To carry out slight image size increases interpolation is used to estimate the new pels and "move" the sampling points. The result is an image which may only contain a few of the original pel values, the rest are estimates, so the interpolation method is critical. Simply taking the nearest neighbour value to the point required is very quick but gives poor quality. A technique called bilinear interpolation using a 2x2 area is good for fairly smooth images and errors are difficult to see. Bilinear interpolation using 4x4 blocks is more complex and hence slower but yields good results. Interpolation is also required to rotate or geometrically correct an image. Programs such as Adobe Photoshop have all three techniques available so the simplest can be used first for speed and checking, then bilinear can be used for the final image.

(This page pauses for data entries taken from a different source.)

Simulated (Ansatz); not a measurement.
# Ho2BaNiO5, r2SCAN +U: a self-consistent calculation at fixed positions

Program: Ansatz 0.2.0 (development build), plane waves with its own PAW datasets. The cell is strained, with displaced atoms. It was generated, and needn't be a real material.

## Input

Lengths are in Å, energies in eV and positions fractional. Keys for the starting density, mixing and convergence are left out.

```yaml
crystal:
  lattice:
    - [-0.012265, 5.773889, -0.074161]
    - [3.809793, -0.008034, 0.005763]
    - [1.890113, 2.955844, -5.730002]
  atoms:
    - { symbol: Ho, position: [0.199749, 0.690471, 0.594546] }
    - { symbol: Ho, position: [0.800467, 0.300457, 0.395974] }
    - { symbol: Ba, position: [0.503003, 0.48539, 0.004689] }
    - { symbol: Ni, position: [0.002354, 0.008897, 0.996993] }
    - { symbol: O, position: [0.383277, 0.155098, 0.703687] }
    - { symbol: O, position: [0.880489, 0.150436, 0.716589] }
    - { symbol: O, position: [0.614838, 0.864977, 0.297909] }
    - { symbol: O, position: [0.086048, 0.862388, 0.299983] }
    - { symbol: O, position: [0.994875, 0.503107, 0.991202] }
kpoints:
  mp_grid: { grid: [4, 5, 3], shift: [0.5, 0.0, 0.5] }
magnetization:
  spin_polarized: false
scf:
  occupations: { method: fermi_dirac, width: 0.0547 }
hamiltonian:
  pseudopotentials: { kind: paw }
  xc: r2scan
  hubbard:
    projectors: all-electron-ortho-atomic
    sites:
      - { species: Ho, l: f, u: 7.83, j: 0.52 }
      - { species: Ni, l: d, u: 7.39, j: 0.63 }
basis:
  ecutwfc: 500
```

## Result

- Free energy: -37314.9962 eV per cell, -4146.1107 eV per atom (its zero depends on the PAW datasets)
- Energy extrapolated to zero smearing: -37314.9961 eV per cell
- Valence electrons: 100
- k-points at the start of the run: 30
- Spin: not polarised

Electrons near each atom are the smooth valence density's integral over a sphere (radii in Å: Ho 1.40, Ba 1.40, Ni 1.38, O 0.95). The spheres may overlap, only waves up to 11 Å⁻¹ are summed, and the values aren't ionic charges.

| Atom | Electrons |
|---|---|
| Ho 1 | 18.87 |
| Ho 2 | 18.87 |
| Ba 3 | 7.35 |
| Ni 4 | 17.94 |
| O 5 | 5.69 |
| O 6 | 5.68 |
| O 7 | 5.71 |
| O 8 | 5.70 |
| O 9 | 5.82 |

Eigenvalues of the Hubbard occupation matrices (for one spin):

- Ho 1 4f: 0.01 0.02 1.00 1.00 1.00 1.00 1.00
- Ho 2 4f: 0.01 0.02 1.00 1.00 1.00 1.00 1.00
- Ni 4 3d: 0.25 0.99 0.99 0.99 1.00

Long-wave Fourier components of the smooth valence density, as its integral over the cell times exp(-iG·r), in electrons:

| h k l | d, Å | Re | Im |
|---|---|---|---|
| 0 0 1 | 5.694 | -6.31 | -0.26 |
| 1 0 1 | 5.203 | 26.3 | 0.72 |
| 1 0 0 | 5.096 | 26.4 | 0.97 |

Resampling an image can intruduce artifacts and blurring so it must be done carefully. If an image is repeatedly rotated or resized it will become progressively distorted. Once an image is shrunk it can not be expanded to its original state without blurring. For this reason it is important to retain original scans of images, preferably of higher resolution than needed.

Image data compression

A digital image starts out with much more data then an analogue one because each sample contains many bits, so to transmit or store it requires more bandwidth or space. Digital images also contain redundant data such as large smooth areas, especially in documents. Picture compression uses many techniques based on removing the redundancies and exploiting the properties of the eye. A lossless technique where no actual degradation occurs can only achieve around 3:1 compression with non-document images, but is ideal for archiving where no loss can be tolerated. Documents containing text with large uniform areas can be compressed such as run-length coding where the number of consecutive identical values are stored instead. A technique which is very useful for text or data with a concentration of some values (a peaked histogram) is Huffman coding. For example some data may have mostly values of 50 with decreasing amounts of values either side. Huffman coding assignes a short code to the value 50, a slightly longer one to 49 and 51, and so on. In practice all the values are arranged in order of probability and assigned longer codes. Clearly the codes must be clearly divisible on decoding, so ambiguous codes such as 1 and 11 could not be used because 11 could be two 1's! The result is that most of the data is compressed considerably (8->1 maximum) and the least frequent values are actually made bigger as they use very long codes (more than 8 bits are needed due to the decoding problem). Typical Huffman codes may look like this: 1, 00, 011, 0100, 01010, 01011, .... etc

One fundamental property of images is that each pel is usually similar to its neighbours, so it is usually possible to predict what it will be from previous pels. The difference between the real value and the prediction is usually very small and its statistics are so peaked that compression is made easier. Figure 15 shows a typical histogram of the difference between the previous and current pel (the centre of the plot is zero). Statistical coding such as Huffman, work well with such data. However a difference image actually starts with more values than the original image (-255 to 255 instead of 0 to 255) which could make the compressed data bigger than the original! By storing the large differences less accurately it is possible to use even fewer bits. This corrupts the image but only where there are big steps, where the eye can not see errors anyway (visual masking occurs). This technique (DPCM: Differential Pulse Code Modulation) can achieve a compression of around 8:1 with little visual effect and is commonly used in broadcasting. Usually a specialised quantiser is used which progressively allocates fewer bits to larger differences.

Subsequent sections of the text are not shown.